How Pilots Talk About Safety

I mentioned last month that the Aircraft Owners and Pilots Association, "my" NRA, was like the real NRA in some of its intransigent lobbying -- but different in its near-obsessive focus on identifying and reducing the factors that create dangers from flying, for pilots and innocent passengers alike. The video below is the kind of thing I have in mind. It's a recreation, from the AOPA's Air Safety Foundation, of the "accident chain" that led to the death of four people -- in the same kind of airplane that I fly.


If you watch this, the things you'll see include:

- The most common cause of fatalities for general-aviation pilots. The story of this crash, with small adjustments, is the story of John F. Kennedy Jr's crash back in 1999.*

- The patience and concern of the controllers in the FAA's air-traffic control system in trying to deal with someone who had clearly gotten himself into serious trouble.

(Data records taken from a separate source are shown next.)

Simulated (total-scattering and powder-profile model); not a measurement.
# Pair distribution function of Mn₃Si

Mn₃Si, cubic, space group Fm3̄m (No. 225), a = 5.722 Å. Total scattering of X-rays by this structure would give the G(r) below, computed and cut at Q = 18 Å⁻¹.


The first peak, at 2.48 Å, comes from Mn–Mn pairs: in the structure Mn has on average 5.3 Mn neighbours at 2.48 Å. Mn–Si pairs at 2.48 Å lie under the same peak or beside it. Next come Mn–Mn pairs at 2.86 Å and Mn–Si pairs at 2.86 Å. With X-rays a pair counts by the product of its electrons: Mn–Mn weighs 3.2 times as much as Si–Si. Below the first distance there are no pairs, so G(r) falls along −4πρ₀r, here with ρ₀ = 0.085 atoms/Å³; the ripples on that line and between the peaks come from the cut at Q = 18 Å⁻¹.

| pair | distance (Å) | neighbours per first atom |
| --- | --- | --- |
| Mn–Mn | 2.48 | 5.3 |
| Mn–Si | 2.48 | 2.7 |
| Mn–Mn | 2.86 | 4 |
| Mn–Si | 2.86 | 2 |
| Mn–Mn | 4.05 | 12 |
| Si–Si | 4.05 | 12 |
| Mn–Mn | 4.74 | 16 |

- The AOPA's "this shows attitudes that all of us could be guilty of" moral, as a way of reminding everyone involved in aviation of pitfalls and assumptions to watch out for.

Apart from any of that, there is the terrible drama of hearing a person who will soon be dead, along with several members of his family, as he tries to talk his way out of the trouble he is in. This takes a few minutes, but anyone familiar with aviation will understand its power -- and others may be compelled by the mounting tension.

___
* In both cases, the essential problem was the one that William Langewiesche described 20 years ago in his Atlantic article "The Turn." If you cannot see out of an airplane, if you can't look at the ground or orient yourself to the horizon, it is simply impossible by "seat of the pants" sensations to tell up from down, or know which direction you are flying. That sounds unlikely, but Langewiesche explains why it is so -- and why pilots who have not been through "instrument training" inevitably start spiraling toward the ground once they get into the clouds. That is what happened to JFK Jr., and it is what appears to have happened in this sad case.

I took my "practical exam," or check flight, for an instrument rating the day after the JFK Jr. crash. I heard about it in detail through those next few hours.